A few days ago I came across a tweet which quoted a graffiti in a Tel-Aviv wall: “if you just look back-you have a refugee in your family”. So, this could be true in many countries for many peoples; still, it was in a graffiti in Tel-Aviv, of all places. A city which has become as cosmopolitan, unequal, and a refugee haven as any large western city in Europe. Let’s leave America aside for now, the subject is too sensitive. Let us focus on the refugees and us, the Jews.
As Donniel Hartman likes to remind us, all we need to know is in one sentence: “you shall remember you were a slave in Egypt”. It is repeated many times in the Torah and it is the justification of every commandment or mitzvah we’re instructed to keep. So, what defines us is our journey from slavery to freedom; we learn our laws during the journey; and we’re challenged to perfect them for all time. Indeed, ours is a story of refugees.
What refugee does not flee a condition of slavery, even if the word is used metaphorically? What refugee does not search for a promised land of opportunity? What refugee does not seek his/hers/their pursuit of happiness? The analogy is almost too obvious, still one finds the need to delve into the concept and develop the idea further. I’m convinced that we as Jews are the paradigm of a refugee. However, much too often we tend to forget such condition: although The Jewish State of Israel still welcomes Jews from all over the world, we’ve grown used to a precarious stability, a position of relative strength, and an almost certainty of the power to determine our own future.
Precisely because of this (almost) certainty, of this (precarious) stability, of this (relative) position of strength, we need to go back to basics. The issue of the refugees worldwide is a crisis turned into an opportunity, even if only so as far as we can have a conversation about it. It is a crisis we all surely prefer avoided.
Mr. Netanyahu’s tweet boasting of how he stopped illegal immigration from Africa was tactless, as President Trump’s bragging about Mexico paying for the wall. I suppose bad habits are contagious. As President Trump in regard of America’s greatness, Mr. Netanyahu is much too hooked on the heroic, powerful version of the story of Israel and Zionism. One day he reminds us of the Holocaust and the Iranian threat, the next he bullies his policy through by allowing new building projects in the occupied territories or strengthening the knot around the Palestinian people. The problem is not so much of action, but of discourse. Actions deal with the issues on the ground, discourse deals with ideals. The State of Israel must defend itself at any cost, while at the same time pursuits the ideals on which it was founded. It is a hard contradiction to live by, but it is what it is. For a while the lamb won’t lie by the wolf.
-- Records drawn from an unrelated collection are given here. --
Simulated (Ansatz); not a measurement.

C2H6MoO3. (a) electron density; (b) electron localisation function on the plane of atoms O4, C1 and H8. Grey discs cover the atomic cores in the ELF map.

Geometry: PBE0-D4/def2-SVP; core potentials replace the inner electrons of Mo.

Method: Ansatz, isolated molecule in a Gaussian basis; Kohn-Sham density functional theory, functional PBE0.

Our founding, national story as a people clearly begins with a clear, unequivocal, although somewhat complex command: “Lech lecha”, “Go-for you” or it could well be “go-into-you”. That’s how our story begins, and it becomes a story of permanent movement and search. We’re refugees roaming through the land of Canaan, we’re refugees going into Egypt and back (the going back being especially relevant), we’re refugees conquering the land, dealing with the Philistines, and we’re refugees again when the 1st Temple is destroyed. Since then, we’ve been refugees until our very days, when Jews in France are leaving to move to Israel. So, how can we boast about the efficiency of our walls?
Building walls is a course of action to avoid self-destruction, but it is not an ideology. It is only so if we refer to Robert Frost’s “Mending Wall” and his magnificent phrase, “good fences make good neighbors”. Again, this is poetry, at its best. The “neighbor” in Frost’s poem also likes the fence and the act of mending it every year; they are, truly, good neighbors. But we all now vicinity can be hostile; that’s when one needs walls. One does not need, however, to be proud of walls. They can make good neighbors, but they are built mainly to keep bad neighbors out.
The problem will be the day the Messiah comes, when indeed the lamb will lie with the wolf and good fences will make good neighbors. If at that time, whenever it is, our discourse is not one of welcoming and recognition, but rather one of rejection and alienation, it will be impossible to seize the day. As Haredi Jews like to say, you have to do mitzvah to be ready of the Messiah, should he come tomorrow. Likewise, should we agree on some terms of cohabitation, at whatever level, we don’t need a xenophobic discourse but rather a welcoming one.
This is when our condition as permanent potential refugees comes handy. At the same time that we protect ourselves (Jewish People, State of Israel) we must lead a conversation regarding refugees, bans, sea crossings (we know about that too, from the Red Sea to the ship Exodus), tent camping, land distribution, food supplies, etc etc. It is not that we sacrifice ourselves for present-day refugees, but that we lead in providing help, raising awareness, and putting forward the needed conversation on the issue.
Because we were slaves in the land of Egypt.